In a hard hitting press release, Norddeutsche Affinerie says the dramatic rise in electricity prices compels it to reconsider the future viability of its energy-intensive production sectors. “The possibility of closing down particularly energy-intensive sectors, such as the secondary smelter (RWN) in Hamburg, until such time as the company’s own SF power plant is commissioned in 2009, is being considered in order to protect the company from considerable damage. Up to four hundred NA employees could be affected.”
NA says the key to avoiding this is to be found in German energy policy and the four German energy suppliers. “The four energy suppliers operating in Germany use their market-dominant position to the detriment of the German base industry and the whole of German trade and industry. As a result, the electricity costs for NA as an energy-intensive company with a requirement of 650 million KWh/y have doubled over the past three years. If NA buys its electricity at the current price level on the Leipzig electricity exchange EEX, it would have to absorb an additional annual financial burden of millions of Euros.”
NA says it does not “understand Vattenfall Europe’s comments that electricity could have been bought at a more favourable price at an earlier time. This statement can only come from someone who is aware in advance of constantly rising market prices and assumes that the market will not function anyway. Even at the time prices were at their lowest this year, the EEX price was far higher than the actual production costs with completely unjustified pricing of CO2 licenses which were allocated free of charge. The pricing of the CO2 licenses created a windfall profit for the four energy suppliers of €5.3 billion.”
“In order that NA can in future maintain its competitiveness worldwide, and to secure the Hamburg operations long-term, we must save costs until such time as they are reduced by the power plant we are planning”, said NA’s Chief Executive Officer, Werner Marnette. “We are counting on the full support of the Hamburg Senate for the erection of the substitute fuel power plant, so that we should have no delay in realising this project which is crucial for NA.”
The SF power plant which is planned for the long-term will make NA independent of the electricity price tariffs of the four energy suppliers. For NA, as Europe’s largest copper producer, it is the basis of the company’s long-term electricity supply at fair prices.

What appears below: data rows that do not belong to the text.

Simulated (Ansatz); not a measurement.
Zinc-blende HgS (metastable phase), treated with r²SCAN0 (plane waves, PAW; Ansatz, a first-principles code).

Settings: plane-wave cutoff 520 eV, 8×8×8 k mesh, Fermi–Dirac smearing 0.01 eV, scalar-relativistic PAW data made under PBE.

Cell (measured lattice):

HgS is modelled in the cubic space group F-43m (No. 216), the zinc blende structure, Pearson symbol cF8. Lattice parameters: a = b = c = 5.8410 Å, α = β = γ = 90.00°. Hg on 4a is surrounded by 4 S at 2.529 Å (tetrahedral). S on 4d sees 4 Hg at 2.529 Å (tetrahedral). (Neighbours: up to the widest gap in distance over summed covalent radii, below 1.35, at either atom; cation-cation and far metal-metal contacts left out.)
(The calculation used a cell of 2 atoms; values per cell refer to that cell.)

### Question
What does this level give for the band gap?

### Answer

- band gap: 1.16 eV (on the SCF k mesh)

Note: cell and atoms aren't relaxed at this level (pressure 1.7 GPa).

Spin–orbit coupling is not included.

“We are doing everything in our power to safeguard the jobs in the recycling sector in Hamburg. Due to the good economic situation, I am optimistic that redundancies can be avoided if the power plant is commissioned in good time”, said Marnette. “For German citizens and German trade and industry, I hope that the politicians will ensure that the suppliers’ market-dominant behaviour will be effectively countered. Because in Germany not only NA’s jobs are at risk, but more than 660,000 jobs in energy-intensive enterprises.